Once upon a time there was an organization called the National Rifle Association, started out by two Civil War veteran officers who were concerned because most of the troops they commanded in the war didn’t know how to shoot. In those days the Federal Government built a national army by calling up militias from the states and these militias were comprised of volunteers who showed up with their own guns. So the idea behind the NRA was to prepare civilians for military duty before they were called up because we didn’t yet have a military draft and we didn’t stick new draftees in boot camps in order to teach them how to march, fire their weapons and other military things.

CG             Once we began maintaining a ‘standing’ army either with draftees or volunteers, the whole idea that we needed to train civilians in the proper use of firearms disappeared.  But just around the same time (post-1900) that hunters like Theodore Roosevelt and naturalists like George Grinnell realized that hunting was inextricably connected to conservation, America’s ‘oldest civil rights organization’ began combining safety training and marksmanship with sport and preservation of the outdoors as its primary goals.

These themes predominated in NRA messaging until the 1980s when open range started to disappear along with the hunters who took guns out to the country to engage in sport. In fact, the whole definition of ‘outdoor sports’ veered away from hunting and fishing to embrace hiking, camping, trekking and kayaking down a whitewater stream rather than sitting in a rowboat and casting a line into the pond.

If the gun industry and groups like the NRA hadn’t discovered a new reason to buy and own guns, there would be no gun industry.  And the new reason, as we know, is the idea of using guns for self-defense which previously had been nothing other than a marginal issue basically to justify the manufacture of the little teenie-weenie pocket guns like the Baby Browning or the 1908 Colt.

This is not the time or the place to discuss why some Americans have recently decided that the only thing which stands between their survival and complete annihilation is access to a gun.  Suffice it to say, however, that the armed-citizen subculture is invariably promoted by Gun-nut Nation and certain pro-gun sycophants as being much larger and more vibrant than it actually is (the lack of attendance at the recent concealed-carry expo in Milwaukee being a case in point.) Nevertheless, since concealed-carry appears to be the only issue that is keeping the industry alive, there’s no end to the new products being rolled out to meet market demand.

And one of those new product lines is the concealed-carry insurance program, Carry Guard, being sold by the NRA.  Today I just received an email from Carry Guard which gives me the opportunity to download a ‘free guide to lawful self-defense’ basically a come-on for selling me the insurance package that will ‘protect’ me in case I have to pull out the old banger and bang away.

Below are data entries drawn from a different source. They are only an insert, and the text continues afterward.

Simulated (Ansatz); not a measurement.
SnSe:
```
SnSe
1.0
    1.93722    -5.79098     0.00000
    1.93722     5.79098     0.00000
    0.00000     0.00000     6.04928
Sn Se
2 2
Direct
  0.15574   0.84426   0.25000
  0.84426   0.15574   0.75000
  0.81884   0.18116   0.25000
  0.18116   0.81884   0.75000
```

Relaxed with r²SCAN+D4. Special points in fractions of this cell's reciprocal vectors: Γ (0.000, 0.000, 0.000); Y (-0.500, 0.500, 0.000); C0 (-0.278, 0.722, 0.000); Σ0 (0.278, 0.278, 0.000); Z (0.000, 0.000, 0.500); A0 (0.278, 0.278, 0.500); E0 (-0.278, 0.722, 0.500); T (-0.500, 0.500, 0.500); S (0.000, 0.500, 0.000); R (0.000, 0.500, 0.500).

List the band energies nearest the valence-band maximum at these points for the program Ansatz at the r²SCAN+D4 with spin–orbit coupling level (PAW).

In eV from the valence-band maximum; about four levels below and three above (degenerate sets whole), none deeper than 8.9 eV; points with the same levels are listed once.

The guide, written by ‘experts in the field,’ offers advice on such issues as: What to do with my gun after I shoot someone; how much should I talk to the police; what should I say to bystanders, etc.  In other words, the information in this guide is designed to protect me after I used my gun to protect me.

This guide is so stupid that either the NRA believes its members would score below the idiot level on an IQ test, or they really believe that people will always respond to any ‘free’ offer, or maybe both. If anyone spends one second considering any legal advice from anyone other than their personal attorney, then they deserve to get scammed. Which is exactly what this Carry Guard product is – a complete scam. But since the idea that walking around with a gun will protect you is simply not true, one good scam deserves another, right?